We have an altar

imageAfter months of waiting for stone masons to finish repair work, a stone topped altar has been located in the chapel at ARK William Parker Academy.
The altar was originally in an Anglican monastery and was then passed to the Rev’d Colin Tolworthy, lately incumbent of Holy Trinity, Hastings. He used it in his home for weekday Eucharist until he retired and moved into more limited accommodation. He then entrusted the altar to the Rev’d Robert Featherstone of All Saints, Hastings Old Town. He used the altar in his church, where the Rev’d William Parker served in the early 1600s, until it was replaced by a more portable altar. Last summer Father Robert gave the altar to me as a personal gift with the understanding that it would used for Eucharist at the school.
At All Saints the stone was mysteriously, and seriously, damaged. It had been broken into several pieces and the fragile material was difficult to cement and required steel rods to keep it. But at last it arrived from the stone masons just in time for a brief visit paid to William Parker by the Rt Rev’d Martin Ward, Bishop of Chichester.
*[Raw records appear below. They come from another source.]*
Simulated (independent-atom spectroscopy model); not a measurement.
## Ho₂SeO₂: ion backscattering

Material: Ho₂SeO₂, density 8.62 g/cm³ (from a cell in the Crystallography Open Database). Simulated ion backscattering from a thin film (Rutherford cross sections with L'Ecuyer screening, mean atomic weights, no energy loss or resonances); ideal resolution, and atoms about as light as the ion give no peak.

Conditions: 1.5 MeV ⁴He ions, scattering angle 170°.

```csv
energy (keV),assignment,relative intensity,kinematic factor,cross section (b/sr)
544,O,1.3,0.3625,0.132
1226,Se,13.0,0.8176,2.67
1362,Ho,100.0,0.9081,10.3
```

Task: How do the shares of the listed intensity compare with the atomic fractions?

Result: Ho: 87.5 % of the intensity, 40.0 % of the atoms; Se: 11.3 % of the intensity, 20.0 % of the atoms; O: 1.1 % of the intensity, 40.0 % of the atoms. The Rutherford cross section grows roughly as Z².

The edge of the stone is engraved in latin dating its dedication to Epiphany 1853. How appropriate that it should be placed in the school chapel in the first week of Epiphany. The top has four crosses in the corners symbolising the wounds of Christ in his hands and feet. In the centre there is a fifth cross. The stone is borne by a plain oak table. Such beautiful simplicity.
We have an altar of another kind too. It is even more beautiful. The writer to the Hebrews was probably addressing a situation in which Jewish converts were challenged by the taunt that as Jews they had an altar in the temple but as Christians they had nothing of the sort. But the writer protests, “We have an altar.” He was not thinking of any Eucharistic Table but of Calvary’s cross and all that happened there. Christ’s body was broken and his blood was shed. We have an altar with powerful significance for the human soul. We have an altar.